From: David Picon Alvarez (email@example.com)
Date: Thu Nov 04 2004 - 02:46:48 MST
> Coming at this business from the EP side, I think Collective Volition
> not even be a good idea, though it might be that I don't understand some
> special meaning beyond the obvious meaning of the words.
Collective Volition is a technical term, not just an aggregate of people's
At the risk of getting it wrong, I'll write why I think you are.
> The problem is stressed humans. That includes those who think they see
> "looming privation" in the future and the ones who have been switched into
> a degraded mode of thinking (non-rational) by a physical attack. The
> "collective volition" of such people is scary.
Collective Volition is not about what humans want, right now. Doubtless if
implemented thus, we'd get a machine to print currency. The CV is about what
humans congruently want if they were more like the person they wish they
were, id est, knew more, had unbound time to think about it, and unbound
information about the issue. You may argue that there will be no congruence,
and I have no counter-argument for that.
So, even in the worst of times, people have an idealist desire not to wage
war, etc. This would be picked up by CV, and the extrapolated volition would
come from agents that would be less prone to war and to irrational thinking.

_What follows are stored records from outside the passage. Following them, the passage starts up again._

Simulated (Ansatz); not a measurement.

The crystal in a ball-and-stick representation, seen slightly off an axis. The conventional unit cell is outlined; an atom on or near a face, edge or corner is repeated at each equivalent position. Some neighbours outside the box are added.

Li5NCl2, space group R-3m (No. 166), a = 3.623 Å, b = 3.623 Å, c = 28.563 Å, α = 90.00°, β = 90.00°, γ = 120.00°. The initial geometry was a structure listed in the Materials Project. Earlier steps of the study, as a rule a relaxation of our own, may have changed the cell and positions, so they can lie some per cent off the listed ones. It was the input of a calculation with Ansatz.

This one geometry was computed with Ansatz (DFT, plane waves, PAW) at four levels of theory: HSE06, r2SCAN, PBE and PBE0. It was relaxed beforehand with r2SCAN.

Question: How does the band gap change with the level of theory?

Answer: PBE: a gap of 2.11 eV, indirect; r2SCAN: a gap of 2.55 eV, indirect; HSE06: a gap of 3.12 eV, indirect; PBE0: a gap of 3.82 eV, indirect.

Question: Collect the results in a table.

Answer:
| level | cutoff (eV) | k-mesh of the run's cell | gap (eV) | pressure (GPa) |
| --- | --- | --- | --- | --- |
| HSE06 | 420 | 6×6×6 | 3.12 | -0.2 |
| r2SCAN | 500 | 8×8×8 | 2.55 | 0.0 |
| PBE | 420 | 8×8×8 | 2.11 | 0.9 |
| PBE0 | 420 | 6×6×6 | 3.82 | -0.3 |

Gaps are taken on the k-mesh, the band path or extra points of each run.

Likewise the virtues of tolerance, happiness and Western *Liberal Democracy
have been thoroughly established as desired by the powers that be, to the
point that claiming one agrees with them is condition sine qua non to hold
power, and so it is likely that CV would extrapolate from tolerant,
happiness-driven Liberal-Democratic individuals. I'm not sure myself this is
an entirely great thing, but the EP issues are pretty much non-existent for
CV, as CV considers what we wish we were, and not what we are, and one thing
we all wish we were is free from the evolutionary detritus of our past,
*1I mean here the traditional, early XX century meaning of Western Liberal
Democracy, nothing about political orientation itself.